Add to that the fact that Buddy Guy has not only shared stage and studio with the great bluesmen of this age – Muddy and the Wolf, Sonny Boy Williamson, Little Walter and many others – but he also played on Water’s seminal 1963 Folk Singer album. There’s also no misinterpreting Waters’ actions in those last years of his life: The Chicago-blues torch was passed to his adoring disciple.

But it isn’t a torch, Guy asserts, “It’s a load.”

Among the living, only B.B. King and John Lee Hooker are in the same league with him. So Mr. Buddy Guy will have to forgive me, but a little special treatment is in order.

And yet Guy remains, above all, unflaggingly humble. I accuse him of it, and he laughs. “I’m still a little country boy that used to wouldn’t talk to you, man.” (Legends can stay stuff like that.) “I’m still shy myself.

“I never felt like I was anything special,” he continues, “and still don’t. I think when [you] learn something, or God gives you a talent, you share it.”

But that talent, he reiterates, doesn’t make you somehow better than your fellow man. Treat me as I was before you knew who I was.

“It didn’t make me a different person because I learned how to play the guitar,” he asserts. “And it didn’t make me a different person because I won a Grammy, or because I won that Billboard award. I’m still the same person my mama used to tell, ‘Never forget where you came from.’

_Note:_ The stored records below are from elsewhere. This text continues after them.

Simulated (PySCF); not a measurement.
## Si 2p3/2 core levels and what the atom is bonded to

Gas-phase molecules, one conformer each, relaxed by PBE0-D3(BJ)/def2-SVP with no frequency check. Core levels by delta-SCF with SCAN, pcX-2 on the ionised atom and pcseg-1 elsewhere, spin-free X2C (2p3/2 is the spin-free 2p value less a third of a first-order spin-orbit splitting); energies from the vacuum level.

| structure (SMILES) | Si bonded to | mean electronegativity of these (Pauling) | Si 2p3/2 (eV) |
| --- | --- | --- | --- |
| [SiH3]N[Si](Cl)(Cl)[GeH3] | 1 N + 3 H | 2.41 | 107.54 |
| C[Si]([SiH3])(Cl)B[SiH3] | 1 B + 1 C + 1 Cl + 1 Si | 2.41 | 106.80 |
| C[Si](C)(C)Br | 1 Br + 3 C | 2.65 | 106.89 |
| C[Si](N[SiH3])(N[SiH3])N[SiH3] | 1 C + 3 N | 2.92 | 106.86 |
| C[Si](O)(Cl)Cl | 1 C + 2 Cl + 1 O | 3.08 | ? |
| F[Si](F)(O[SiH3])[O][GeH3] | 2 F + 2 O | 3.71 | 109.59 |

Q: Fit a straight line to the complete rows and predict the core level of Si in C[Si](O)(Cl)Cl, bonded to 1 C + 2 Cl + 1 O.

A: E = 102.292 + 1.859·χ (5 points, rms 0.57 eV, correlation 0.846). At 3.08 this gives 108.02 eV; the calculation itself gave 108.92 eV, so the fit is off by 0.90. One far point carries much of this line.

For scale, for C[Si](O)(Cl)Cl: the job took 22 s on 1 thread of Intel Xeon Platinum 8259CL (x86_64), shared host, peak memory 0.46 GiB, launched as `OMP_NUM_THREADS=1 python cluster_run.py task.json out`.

“God didn’t give me [a talent] to say, ‘I can give you something to make you different from somebody else. [Instead], I give you this to … make people laugh and enjoy themselves for that moment. I give you the gift to them, and you give them the enjoyment of listening to you.’

“And I’m having just as much joy givin’ it as they is receivin’ it.”

Inarguably, there’s more joy for Guy now than even a few years ago. Before his Chess Records deal, he experienced some mighty lean times, and when that deal fell through in ’67, there were plenty more lean times still ahead. That same year, in fact, Guy was forced to take a job driving a tow truck.

“I couldn’t make enough money to take care of my family as a guitar player,” he explains.

But his love of music would never let him quit outright, not through the nights of playing for food and having to sleep outside, or the slightly better nights of hotel rooms without doors.

“I was so crazy,” he says. “I didn’t have sense enough to say, ‘I don’t like this stuff.’ I didn’t have sense enough to say, ‘I’ll quit,’ ‘cause I loved it so well. Now, a young person can say, ‘Shit, I’ll learn it and get rich.’

“When I learned to play guitar,” Guy continues, “I didn’t learn for money, [but] for the love of the music. It wasn’t no such thing as lookin’ up [at a musician] and sayin’, ‘One day I could live comfortable and be travelin’ from city to city around the world, gettin’ paid for what you do.’ And then, all of a sudden, it happens. The British guys came in. And in the ‘60s, people went to payin’ good money for [blues music]. Record companies went to sellin’ millions of records. And that was the time when you sold a million records, you was the biggest thing out there.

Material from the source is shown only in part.